The reason is what we refer to in the formal logic world as "a priori axiom." That is, people have decided what is true before they are confronted with the evidence, such that they will only accept information which is compatible with that presumed truth. Christians worldwide have adopted the worldview that every verse of the translated English Bible should be understood according to it's literal modern interpretation, a priori axiom, even though it written thousands of years ago, in a different language, in an entirely different context. It is a worldview that I believe to be errant, self-contradictory, and illogical. And because it is illogical, I believe it is a worldview that must be abandoned if the church is to survive and God's real word is to be spread.

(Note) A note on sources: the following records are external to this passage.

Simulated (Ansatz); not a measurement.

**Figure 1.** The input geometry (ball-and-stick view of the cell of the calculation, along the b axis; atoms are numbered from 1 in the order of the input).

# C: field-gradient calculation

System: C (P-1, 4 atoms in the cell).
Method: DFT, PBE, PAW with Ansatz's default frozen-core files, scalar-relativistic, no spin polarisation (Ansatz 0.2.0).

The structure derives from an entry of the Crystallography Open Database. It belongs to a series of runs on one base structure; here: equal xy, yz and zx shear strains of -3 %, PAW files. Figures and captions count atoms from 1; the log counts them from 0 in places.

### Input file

Those who point to gaps in the fossil record or the inexact nature of radiometric dating as evidence that centuries of scientific study and mountains of research are entirely false are doing themselves a disservice. The pretend that just because no living human ever observed the Big Bang, or observed macro-evolution in action, and it is impossible to prove those things objectively, that one should not believe those things. But in doing so they discredit their own faith, because no living human has ever observed the birth of Jesus Christ or Noah's Ark, either, and nor can those things be proven. They hold the scientific world to a higher standard of knowledge than they apply to themselves, and in so doing encourage others to discredit Christianity as hypocritical.

500 years ago, a similar debate was happening between the Church in Rome and men like Copernicus and Galileo. For over a millenium, the church had adopted the geocentric astronomic model of Ptolemy, which said that the sun, moon, stars and planets all revolved around the Earth. They accepted this model because it seemed compatible with a literal interpretation of the Bible: Psalm 93:1, Psalm 96:10, and 1 Chronicles 16:30 all read "the world is firmly established, it cannot be moved." But when men like Copernicus and Galileo math, a telescope, and years of careful study to show that this probably wasn't the case, they were ostracized, censored, and arrested. Others were even killed for saying so. It took the Catholic Church until 1757 to suspend its ban on heliocentric writings (including those of the great Isaac Newton), and they only relented because it had been essentially proven. Today Christians all over the world know for a fact that the earth does, in fact move, both by rotating on its axis and by revolving around the sun. The verses which said it could not be moved are now understood figuratively, such that the world is eternal, or that it cannot be moved by a mere human, or that what God has done cannot be changed, etc.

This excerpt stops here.